Bowmanville and Durham Region are one step closer to getting train service into the area.
Lindsey Park, MPP for Durham, announced Thursday that a business case will be presented to Metrolinx next week that could add a number of GO train stops. The move could see all-day, two-way service implemented at new stations all the way to Bowmanville — a welcome change for residents who would no longer have to use a GO bus to travel out of town.
“If we’re looking at the quality of life for our residents, a lot of people don’t have the choice but to drive into Toronto,” says Adrian Foster, mayor of Clarington municipality.
Thursday’s announcement is big news for Clarington, Durham Region and beyond as it could be a huge boost to the economy, bringing more people to the municipality.
“There are roughly 2,500 houses all within walking distance of that GO train, so think of the quality of life for those residents and the increase of the value of their properties,” Foster said. “It’s huge.”
After an extensive review, officials have made a recommendation, which entails trains following the Canadian Pacific rail line north of the 401. The GO line would continue through the current Oshawa GO station and see four new stations added at Thornton’s corner, Ritson Road, Courtice and on to Bowmanville.
“Whether you live in downtown Oshawa, you live in Bowmanville or Courtice, you are right in the centre of these communities and there will be a station,” says Park.
The addition could see growth in the area as well, bringing hundreds of people back and forth throughout Durham Region.
“The direction we’re going is fantastic and this is going to be something that will help our young people and our families 10, 15, 20 years from now,” says Durham regional chair John Henry.
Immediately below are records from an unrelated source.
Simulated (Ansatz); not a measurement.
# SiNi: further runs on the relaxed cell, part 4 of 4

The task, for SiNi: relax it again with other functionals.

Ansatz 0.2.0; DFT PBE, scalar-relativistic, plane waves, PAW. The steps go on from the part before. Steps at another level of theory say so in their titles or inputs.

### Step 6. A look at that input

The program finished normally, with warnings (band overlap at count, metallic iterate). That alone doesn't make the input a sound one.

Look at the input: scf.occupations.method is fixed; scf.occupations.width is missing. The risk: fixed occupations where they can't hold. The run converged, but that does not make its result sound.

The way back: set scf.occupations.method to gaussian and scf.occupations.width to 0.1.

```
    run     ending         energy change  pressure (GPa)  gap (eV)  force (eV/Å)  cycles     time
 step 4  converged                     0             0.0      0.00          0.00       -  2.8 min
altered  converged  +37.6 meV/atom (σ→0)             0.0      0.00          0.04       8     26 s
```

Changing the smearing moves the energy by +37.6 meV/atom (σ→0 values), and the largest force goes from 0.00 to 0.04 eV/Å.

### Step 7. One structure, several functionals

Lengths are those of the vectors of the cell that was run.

A train to Bowmanville has been a long time coming and a battle that previous governments have also been fighting. In 2016, a sign was put up promising new GO Transit from the Kathleen Wynne Liberals. Fast forward to 2019, where Park sent a letter to the PCs saying the former Liberal government’s plan was too expensive and did not provide full-day service.
Now, after several public meetings held by the Crown agency, Metrolinx staff are recommending all-day service to the board.
“We’re hopeful that the board of directors for Metrolinx will approve of that option,” Park said.